In a Fortune interview, billionaire former eBay CEO Meg Whitman, who hopes to be the next Republican governor of California, shows she has more money than sense, an excellent recipe for entering politics.

She tells Fortune that she might spend $50 million of her own money on the campaign. That figure daunts even Jerry Brown, the state attorney general who's running for a second stint as governor: "That's a lot!"

But what does she bring besides money? The article glosses over her spotty voting record — she voted in less than half of the past 10 year's elections. And it also gives her a pass on her opposition to gay marriage. That position, in particular, has enraged natural supporters inside eBay and around the Bay Area, where a business conservative might otherwise hope to win crossover votes. (Puzzle this one out: Whitman's longtime assistant at eBay, Anita Gaeta, is a lesbian who lives with her partner in San Jose, and is working with her on the campaign.)

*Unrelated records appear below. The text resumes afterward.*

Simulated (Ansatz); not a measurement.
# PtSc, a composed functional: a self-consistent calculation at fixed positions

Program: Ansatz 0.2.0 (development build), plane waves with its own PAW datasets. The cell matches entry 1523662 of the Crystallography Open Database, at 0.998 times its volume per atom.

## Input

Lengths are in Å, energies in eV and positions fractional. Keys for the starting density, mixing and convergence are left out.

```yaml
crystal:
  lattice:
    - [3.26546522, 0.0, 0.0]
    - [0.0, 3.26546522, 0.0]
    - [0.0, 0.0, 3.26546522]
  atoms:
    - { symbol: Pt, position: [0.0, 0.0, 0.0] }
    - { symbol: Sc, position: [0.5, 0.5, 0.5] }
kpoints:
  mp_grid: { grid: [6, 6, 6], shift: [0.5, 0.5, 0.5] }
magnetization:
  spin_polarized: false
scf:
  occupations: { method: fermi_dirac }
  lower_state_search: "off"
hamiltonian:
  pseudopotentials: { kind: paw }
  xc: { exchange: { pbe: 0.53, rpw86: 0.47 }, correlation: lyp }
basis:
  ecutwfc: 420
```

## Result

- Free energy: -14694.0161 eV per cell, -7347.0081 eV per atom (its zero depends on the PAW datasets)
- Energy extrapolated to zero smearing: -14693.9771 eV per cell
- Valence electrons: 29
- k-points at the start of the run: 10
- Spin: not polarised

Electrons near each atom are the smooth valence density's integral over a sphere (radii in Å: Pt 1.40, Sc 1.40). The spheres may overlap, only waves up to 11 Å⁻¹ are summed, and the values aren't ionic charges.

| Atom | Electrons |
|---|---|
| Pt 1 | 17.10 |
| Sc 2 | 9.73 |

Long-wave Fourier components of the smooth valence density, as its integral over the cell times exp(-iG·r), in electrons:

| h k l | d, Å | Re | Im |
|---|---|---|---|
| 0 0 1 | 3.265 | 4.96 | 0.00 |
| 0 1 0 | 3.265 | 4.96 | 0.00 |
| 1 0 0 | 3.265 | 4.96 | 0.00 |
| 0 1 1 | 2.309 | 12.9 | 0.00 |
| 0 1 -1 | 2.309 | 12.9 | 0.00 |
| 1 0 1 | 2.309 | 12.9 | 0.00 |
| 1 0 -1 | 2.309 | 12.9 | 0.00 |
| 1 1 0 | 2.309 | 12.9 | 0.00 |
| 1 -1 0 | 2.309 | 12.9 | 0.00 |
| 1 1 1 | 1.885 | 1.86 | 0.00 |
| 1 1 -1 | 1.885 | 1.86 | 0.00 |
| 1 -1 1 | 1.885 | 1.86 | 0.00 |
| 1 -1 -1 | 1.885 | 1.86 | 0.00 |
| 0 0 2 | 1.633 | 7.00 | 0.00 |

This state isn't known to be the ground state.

Whitman's fundamental mistake seems to be thinking that the decisiveness she displayed as eBay's CEO will translate into governance. Hold on a second. Was Whitman that great a CEO, beyond eBay's first few years, when the startup was fueled by the strength of founder Pierre Omidyar's idea of an online auction?

She made several bad mistakes in the second half of her career at eBay: buying the voice-over-Internet startup Skype for $2.6 billion; enraging eBay's sellers by hiking fees; and putting a revolving door of leaders through PayPal, the company's online service, which eBay is only now focusing on as a growth engine.

So, let's review: This is a person who engaged in wasteful spending, raised eBay's equivalent of taxes, and squandered opportunities for growth.

"Being CEO of the state is not a popularity contest," she says. Well, actually, last time we checked, getting the job was. Whitman had better start trying being popular, because running on her business record seems like a non-starter.